Terrestrial Switchoff - sorry to labour the point but...

On 01/04/2013 13:06, J. P. Gilliver (John) wrote:
In message , Jim Lesurf
writes:
In article , J. P. Gilliver (John)
wrote:
In message , Jim Lesurf
writes:
In article , Johny B Good
wrote:


[1] Alternatively the other analogy commonly used was that it was
akin to the 'crossover distortion' that would ensue in a class B
amplifier lacking the necessary bias required to avoid the 'dead
zone'.

That's an interesting analogy as *Perfect* class-B would not give any
crossover distortion as described by theory. But reality tends to
defeat this hope once you go beyond any kind of lab demo that is
tweaked with insane levels of care and attention. :-)

I didn't know perfect class B actually existed; I thought it was always,
in practice, class AB.

Indeed. In practice Class B is too evanescent and fragile to have any
useful existence. Hard enough to balance a pencil on its tip without it
being held or supported. Impossible when you then want then the pencil to
write a message...

Slainte,

Jim

I didn't know it could be created at all, in an amplification sense: I
thought all practical circuits had some distortion near the cutoff
(where the signal crosses zero). [I've said "in an amplification sense"
as I think precision rectifiers can be constructed for instrumentation
purposes.]

A pefect class B amplifier can be made in theory, if you have
transistors with a zero switch-on time, and other components with an
infinite bandwidth. The distortion in practical circuits is caused by
the time it takes for the transistors to switch on in response to the
signal, and by non-linearities in the frequency response of the required
feedback loop.

Normally, the best compromise is class AB, where the transistors are
biased to just start conducting. Good efficiency, and reasonable quality.

A lot of modern amplifiers are class D, which has the transistors
operating as HF switches, and not as variable resistances.

--
Tciao for Now!

John.

In article , J. P. Gilliver (John)
wrote:
In message , Jim Lesurf
writes:


That's an interesting analogy as *Perfect* class-B would not give
any crossover distortion as described by theory. But reality tends
to defeat this hope once you go beyond any kind of lab demo that is
tweaked with insane levels of care and attention. :-)

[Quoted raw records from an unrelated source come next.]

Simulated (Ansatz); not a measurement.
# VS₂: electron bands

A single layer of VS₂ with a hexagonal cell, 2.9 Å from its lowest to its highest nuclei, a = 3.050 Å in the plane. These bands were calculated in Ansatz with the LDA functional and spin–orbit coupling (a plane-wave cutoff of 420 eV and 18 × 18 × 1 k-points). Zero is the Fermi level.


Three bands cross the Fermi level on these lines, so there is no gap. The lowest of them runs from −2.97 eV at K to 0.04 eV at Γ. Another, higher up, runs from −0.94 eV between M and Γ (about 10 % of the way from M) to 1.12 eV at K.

I didn't know perfect class B actually existed; I thought it was
always, in practice, class AB.

Indeed. In practice Class B is too evanescent and fragile to have any
useful existence. Hard enough to balance a pencil on its tip without it
being held or supported. Impossible when you then want then the pencil
to write a message...

Slainte,

Jim

I didn't know it could be created at all, in an amplification sense: I
thought all practical circuits had some distortion near the cutoff
(where the signal crosses zero).

You've over-extended my use of 'perfect'. :-) No amplifier - class A, AB,
etc, that I know of has *no* distortion in practice. Despite simplified
models (like that for the orginal 'current dumping') that seem to show
otherwise.

The distinction between B and AB is that the no-signal condition bias
current in the output devices is *just* reduced to zero, and any signal at
all causes some current in one device, or the other, but never both of
them.

Not that either B or AB would have 'no distortion'.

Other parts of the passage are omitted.